I have been using ColdFusion 2016 and ZingCharts (bundled) to dynamically create charts using SQL Server, with a time series on the X axis. When there are time gaps I would like the line chart to also show a gap, but instead the line is continuous and plots each datapoint consecutively.

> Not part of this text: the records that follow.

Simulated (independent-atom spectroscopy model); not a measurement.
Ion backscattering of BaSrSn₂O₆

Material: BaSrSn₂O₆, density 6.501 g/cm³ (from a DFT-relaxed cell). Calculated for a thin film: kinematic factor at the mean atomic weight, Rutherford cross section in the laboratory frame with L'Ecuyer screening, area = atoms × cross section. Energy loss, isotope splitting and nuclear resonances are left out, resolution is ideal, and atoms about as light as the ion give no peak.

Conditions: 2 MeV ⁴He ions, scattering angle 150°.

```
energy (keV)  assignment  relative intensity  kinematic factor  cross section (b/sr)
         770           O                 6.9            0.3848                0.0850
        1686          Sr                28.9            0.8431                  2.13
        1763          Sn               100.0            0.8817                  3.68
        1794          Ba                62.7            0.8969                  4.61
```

A pic of the chart the way it is plotting now, you can see there is no 'gap' between the Oct 29 and March dates, the data just run together:
My data are generally in 15min increments, but there are stretches of time (days or months) where there are gaps in the timeseries and data. I contacted ZingCharts to ask if there was some kind of style tag that controls whether the dates are displayed consecutively or with gaps and there is not. It's something that has to be manipulated at the data-level. If my data were hardcoded I would have to add null values so that the charts would plot with gaps in the timeseries, but my charts are dynamic (a user can choose any number of 7 parameters to add to the chart for a date range they choose). I have found information on how to solve this for hardcoded data, but I'm looking for ideas for solutions for dynamically loaded data/series. I have also found information on a deprecated coldfusion tag for the XML file, isInterpolated="false"
, but that's no longer an option.
My question is what is the best way to solve this? I found some information about creating a calendar table in SQL Server and unioning that with the table(s) providing the data so that all datetimes would be filled. I was wondering if there's another approach that I'm not thinking of? Thanks for any help, I'm very new at all of this.
Update: Here is the current query for the data, which is a bit complicated. It pulls "Nth" rows based on how many parameters (7 available) are selected and how many days are in the date range:
SELECT
distinct
datepart(year, t.sample_date) as [year]
,datepart(month, t.sample_date) as [month]
,datepart(day, t.sample_date) as [day]
,datepart(hour, t.sample_time) as [hr]
,datepart(minute, t.sample_time) as [min]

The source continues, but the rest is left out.